I am thinking that, perhaps, it could be useful to have some steps explicitly laid out for people to use this. Unless (not unlikely) I am totally missing something obvious?
Thank you for your help Sergey,
Hi, I think that I am partially reproduced this case. You should not reference all available packages. They may conflict with each other (the same types into the same namespaces). First of all decide which one you need and then reference it from NuGet (read more about packages on the Stanford NLP website http://nlp.stanford.edu/software/index.shtml).
CoreNLP should be an umbrella project. Almost all available features should be insight.
Is there any link or a tutorial like this to getting started to incorporate this parser in Java?
Originally, it is a Java parser. Instructions are available on the original site – http://www-nlp.stanford.edu/software/lex-parser.shtml
Thank you Sergey !
Can you please tell me how exactly I should make ddl from .jar file. I am unable to do that..

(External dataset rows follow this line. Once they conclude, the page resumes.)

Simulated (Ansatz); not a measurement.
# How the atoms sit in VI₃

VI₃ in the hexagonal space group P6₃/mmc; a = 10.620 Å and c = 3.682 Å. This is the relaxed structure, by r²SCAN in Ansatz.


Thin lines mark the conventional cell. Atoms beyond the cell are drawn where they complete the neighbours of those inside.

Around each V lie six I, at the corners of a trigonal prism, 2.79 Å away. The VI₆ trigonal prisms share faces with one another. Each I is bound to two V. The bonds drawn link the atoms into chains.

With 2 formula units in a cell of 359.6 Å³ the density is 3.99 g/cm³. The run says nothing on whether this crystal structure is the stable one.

I have used your line of code
After downloading, I have two different folders one is ikvmbin-7.2.4630.5 and second is stanford-parser-2012-11-12
Hi, you should not do it by yourself. You can download recompiled version from NuGet https://www.nuget.org/packages/Stanford.NLP.Parser/ .
Up-to-date samples are available here http://sergey-tihon.github.io/Stanford.NLP.NET/StanfordParser.html
Where can i find english.all.3class.distsim.crf.ser.gz file ??
Its throwing the exception as ‘TypeInitializationException’…
I am referencing code from here..
Here it is http://www-nlp.stanford.edu/software/stanford-parser-full-2013-11-12.zip
Big blue button on http://sergey-tihon.github.io/Stanford.NLP.NET/StanfordParser.html page.
I found the link below where they have used some txt files for state,names etc..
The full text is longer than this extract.